The fact that all the leaders without exception have been compelled to listen to this demand and profess agreement with it is a singular confirmation of the idea, which we have advanced more than once, that no one can do just as he pleases with the trade unions. The elemental interests of the workers play their own part and break through all the schemes. At the present writing, the negotiations have been broken off, but this is by no means the end of the affair. Therefore a brief review of what has taken place and some suggestions regarding the future course of the Left wing will not be out of place.
The initiative for the unity negotiations came from a section of the Right wing fakers, with the Lovestoneites acting in their now fully established role of butlers for them. But Stetsky and Co., who control the Joint Council of the A.F. of L. union, are the very people who disrupted the union. It cannot be forgotten for a moment that these outright betrayers of the workers expelled the Left wing and joined forces with the bosses, the police and tbe A.F. of L. bureaucracy to smash the union and the strikes. What does it mean if they now approach the Industrial Union with proposals for unity? It means in the first place that they haven’t got the workers. It means that even those furriers who have been driven back, into the A.F. of L. union by police clubs and economic pressure have not forgotten the traitors and do not trust them. In spite of all the blows dealt by the combined reaction, in spite of all the blunders of the leadership, the soul of the furriers belongs to the Left wing. That is why Stetsky has resorted to the unity maneuver. And by that he, and all those who joined in the unity chorus from Kaufman down, paid tribute to the power of the Left wing.
On the other hand there is no room for doubt that the fakers have gained a certain advantage in the situation and that the Industrial Union has been out-maneuvered. This followed inevitably from the fact that the party, and the leadership of the Industrial Union guided by it, gave over the initiative on the unity question to the Right wing betrayers at every stage of the discussion and negotiations. The unfavorable results were made doubly sure by the failure of the Left wing leaders to formulate a correct position on the issue of unity. Can these leaders ever learn anything? They don’t know yet that the workers really want a united organization and that the question cannot be played with any longer. They don’t know yet – eleven years after the trade union theses of the Second Congress of the Comintern – that trade union unity is the slogan of the Communists. So they hand it over to Stetsky. If he is not grateful for such a contribution, he ought to be. People like Stetsky, whose function in the trade unions is to disrupt and split them, have their work greatly facilitated if they are also allowed to parade as the champions of unity.

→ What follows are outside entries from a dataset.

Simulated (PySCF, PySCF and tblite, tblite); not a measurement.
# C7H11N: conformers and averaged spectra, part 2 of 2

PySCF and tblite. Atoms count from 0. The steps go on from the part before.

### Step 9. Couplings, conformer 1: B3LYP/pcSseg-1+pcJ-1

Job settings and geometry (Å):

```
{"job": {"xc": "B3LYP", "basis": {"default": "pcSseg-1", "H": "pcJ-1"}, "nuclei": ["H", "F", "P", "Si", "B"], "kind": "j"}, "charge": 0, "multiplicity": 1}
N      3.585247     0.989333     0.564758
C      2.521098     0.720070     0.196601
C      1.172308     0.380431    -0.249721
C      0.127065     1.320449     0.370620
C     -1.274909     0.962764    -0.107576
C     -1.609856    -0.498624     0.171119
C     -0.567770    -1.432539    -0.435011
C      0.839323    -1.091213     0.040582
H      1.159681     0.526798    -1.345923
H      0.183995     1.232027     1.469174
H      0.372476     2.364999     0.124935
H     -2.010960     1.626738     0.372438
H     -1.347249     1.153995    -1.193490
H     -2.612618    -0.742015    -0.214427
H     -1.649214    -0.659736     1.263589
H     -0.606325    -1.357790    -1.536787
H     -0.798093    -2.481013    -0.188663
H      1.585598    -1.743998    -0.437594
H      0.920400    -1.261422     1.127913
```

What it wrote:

The Industrial Union leaders presented a sad spectacle throughout the affair Here was a singular case of the preconceived theories of Stalinism colliding with the logic of the class struggle and a sweeping demand of the workers. The result was contradiction and confusion all along the line. The theories simply did not fit the facts, and the whole time was spent in a hopeless attempt to reconcile them. First they were taken unawares by the bold maneuver of the faker and their henchmen from the Lovestone group. Then they said they would not negotiate with the officials of the A.F. of L. union because it is a “company union”. Besides, according to the current theory, it is wrong to negotiate with reactionary leaders. They began to talk about the well-known “united front from below” when they were interrupted by a movement “from below” in their own ranks. Under this pressure – following the masses and not leading them – they had to go to the negotiations and sit at the table with the fakers, choking on their own formulas of “company union” and “united front from below” as though their mouths were stuffed with feathers.
The basic fault in the strategy of the Industrial Union, which has given a real if only a temporary advantage to the Right wing disrupters, proceeds from the abandonment during the “Third Period” of the Lenin teaching on trade union unity. More than two years ago when this error made its first appearance, and on many occasions since, we have pointed this out to the party and the Left wing workers. In the Militant for August 15th, 1929 we wrote the following:
“One of the greatest weaknesses in the current trade union policy of the party is the withdrawal of the slogan of unity. This was a central slogan of the party and one of its mightiest weapons in the fight against the reactionaries. The slogan of unity was one of the most effective means of mobilizing the masses in the needle trades under the Left wing banner. And conversely, although their are other factors, the decline of Left wing power and influence and the revival of the Rights in this field are closely related to the dropping of this slogan.”
The idea expressed there has gained force in all the experience of the Left wing on the trade union field in the intervening period. It has been given a fresh and startling confirmation in the recent developments among the furriers. The unfortunate results of the unity negotiations should be a warning to the Communist workers of the false and dangerous path the party is travelling on the trade union field. If they see it that way, if they exert the necessary pressure to turn the helm, the lost ground can soon be regained. Stetsky’s maneuver will remain a small episode in the struggle for a powerful union of the needle trades workers under the leadership of the Left wing. The masses of the workers there have not been won over by the traitors. They will support the Left wing again if the leadership makes it possible. For this a Communist trade union policy is needed, not as Stalin teaches but as Lenin taught.
We have no intention of suggesting here any “clever” answers for the Industrial Union to make to the fraudulent unity maneuvers of the Right wing disrupters and their Lovestoneite come-ons. What is needed is a reorientation of the whole policy of the Industrial Union. It must put the slogan of unity in the foreground, and really mean it. It must re-educate and rally the workers again around the idea that it is the Communists who fight for the unity of the trade union movement and the reactionaries who disrupt it. A few months of intensive agitation on this point will change the whole situation. One of the very first results of such a course will be the revival of the spirit and confidence of the militant workers. The second result will be a complete retreat of Stetsky and Co. from their hypocritical pretenses regarding unity and the passing of the initiative into the hands of the Industrial Union. This will clarify the situation and put the issues as they really stand. The demand of the workers for unity, which will grow deeper and stronger every day they feel the harsh results of the division and disruption, will become a great motive force behind the Left wing, forcing it forward, strengthening its positions and thereby preparing the ground for a genuine revival of militant unionism in the needle trades.